The profit warning hits Porsche at a very inopportune time. Experts from Stifel emphasize that sentiment towards Porsche was already very negative. Delays in product launches, regulatory issues in the first quarter, weak demand for electric vehicles (BEVs), and low used car prices for the Taycan are burdening the company. "We believe the projected EBIT margin of 17 to 19% for 2025 is a strain on the investment case, and the market currently does not believe in a significant recovery from the forecasted 14 to 15% in 2025." Stifel considers the 2025 forecasts increasingly ambitious given the ongoing deterioration of the Chinese market. Therefore, the experts remain on the sidelines.
The supply shortages are a direct result of the flooding of a production facility of an important European aluminum supplier, according to Porsche. "Affected are aluminum body parts used in all Porsche vehicle series," the company explained in a statement. Despite immediate countermeasures, it is foreseeable that the impending supply shortages will impact production.

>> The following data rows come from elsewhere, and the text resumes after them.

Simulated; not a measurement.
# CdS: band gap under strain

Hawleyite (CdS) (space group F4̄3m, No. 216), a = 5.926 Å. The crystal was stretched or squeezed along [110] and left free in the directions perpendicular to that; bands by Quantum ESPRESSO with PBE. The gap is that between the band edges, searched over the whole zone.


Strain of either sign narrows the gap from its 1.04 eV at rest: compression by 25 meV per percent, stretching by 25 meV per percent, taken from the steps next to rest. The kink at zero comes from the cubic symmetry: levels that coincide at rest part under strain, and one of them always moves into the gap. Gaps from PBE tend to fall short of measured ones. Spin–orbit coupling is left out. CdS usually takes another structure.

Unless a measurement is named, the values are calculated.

The production restrictions could last several weeks and may lead to production stoppages of individual or multiple vehicle series, the company further warned. These delays in production and vehicle deliveries may not be fully compensated for later in the fiscal year.
Next Wednesday, Porsche will release its figures for the first six months of the year.
Meanwhile, the VW parent company Porsche Automobil Holding SE (ETR:PSHG_p) has confirmed its forecast for the current year. Despite this, the Dax-listed share of Porsche SE also fell, recently losing around 2% in value.